The Return of Brezhnev's Stability

A friend recently sent me a RuTube link to two Soviet-era television documentaries by journalist Valentin Zorin, titled "America in the 1970s." Perhaps because many Soviet Jews were already living in the United States -- and writing home about American life -- those programs were unusually sophisticated. They included street footage from New York and San Francisco and acknowledged the United States' economic prowess, breathtaking skyscrapers and natural wonders. Still, their real point, driven home by Zorin, who had made his mark with books such as "America's Uncrowned Kings" was to convince viewers that behind the glittering facade, life for ordinary Americans was no bowl of cherries.

But rather than harp on the old canards about the exploited and downtrodden U.S. working class and a clique of greedy capitalists who had all the money and power, Zorin talked more about the uncertainty of life in the United States. Time and again he returned to the theme that a U.S. worker could lose his job or home at any moment.

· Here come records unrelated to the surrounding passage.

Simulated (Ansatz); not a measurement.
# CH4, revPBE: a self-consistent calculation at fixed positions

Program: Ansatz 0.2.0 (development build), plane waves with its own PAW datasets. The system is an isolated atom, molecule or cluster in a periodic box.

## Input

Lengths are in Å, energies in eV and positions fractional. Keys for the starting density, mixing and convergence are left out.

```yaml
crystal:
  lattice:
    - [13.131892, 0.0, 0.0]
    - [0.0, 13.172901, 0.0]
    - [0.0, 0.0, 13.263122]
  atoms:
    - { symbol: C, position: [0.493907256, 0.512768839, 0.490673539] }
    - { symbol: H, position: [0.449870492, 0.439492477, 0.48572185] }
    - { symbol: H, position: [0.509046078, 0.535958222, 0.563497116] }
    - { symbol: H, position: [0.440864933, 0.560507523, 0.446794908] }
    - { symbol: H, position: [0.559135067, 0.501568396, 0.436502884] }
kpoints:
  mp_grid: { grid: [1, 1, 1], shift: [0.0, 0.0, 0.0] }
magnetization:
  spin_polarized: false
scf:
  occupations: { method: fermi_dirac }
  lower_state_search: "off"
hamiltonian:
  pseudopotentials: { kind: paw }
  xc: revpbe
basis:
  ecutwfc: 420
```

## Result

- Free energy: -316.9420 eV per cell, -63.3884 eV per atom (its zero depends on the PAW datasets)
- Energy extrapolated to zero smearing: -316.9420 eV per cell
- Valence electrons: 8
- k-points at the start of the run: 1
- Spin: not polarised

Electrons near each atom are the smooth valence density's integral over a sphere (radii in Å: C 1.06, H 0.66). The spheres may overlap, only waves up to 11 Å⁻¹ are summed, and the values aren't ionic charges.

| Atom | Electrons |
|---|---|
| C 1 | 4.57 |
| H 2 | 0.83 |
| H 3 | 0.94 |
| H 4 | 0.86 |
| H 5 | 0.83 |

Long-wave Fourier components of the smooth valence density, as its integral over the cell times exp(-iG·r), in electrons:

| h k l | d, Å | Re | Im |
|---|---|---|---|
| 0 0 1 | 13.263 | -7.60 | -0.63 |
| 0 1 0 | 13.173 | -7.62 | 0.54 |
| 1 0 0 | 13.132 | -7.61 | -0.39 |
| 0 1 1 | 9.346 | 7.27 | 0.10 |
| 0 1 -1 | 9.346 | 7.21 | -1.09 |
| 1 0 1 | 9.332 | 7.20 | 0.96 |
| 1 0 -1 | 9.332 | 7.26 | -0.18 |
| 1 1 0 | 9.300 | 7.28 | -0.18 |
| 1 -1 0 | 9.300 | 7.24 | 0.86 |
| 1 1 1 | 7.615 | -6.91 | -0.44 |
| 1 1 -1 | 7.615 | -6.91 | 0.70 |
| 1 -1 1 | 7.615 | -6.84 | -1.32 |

The unspoken contrast with the predictability of Soviet life was obvious. If your cousin sends you a photo of his new car six months after arriving to New York, don't be tempted to follow him. Here, your life is stable and your right to work is guaranteed by the Soviet Constitution.

Curiously, stability has been claimed by the current regime as its main achievement. While Soviet propaganda contrasted communist stability with the unpredictable perils of the United States, now the contrast is drawn with the lawless '90s. Just like Zorin's documentaries, the implicit message from today's Kremlin is: In the 1990s, you may have had freedom, but now you've got law and order.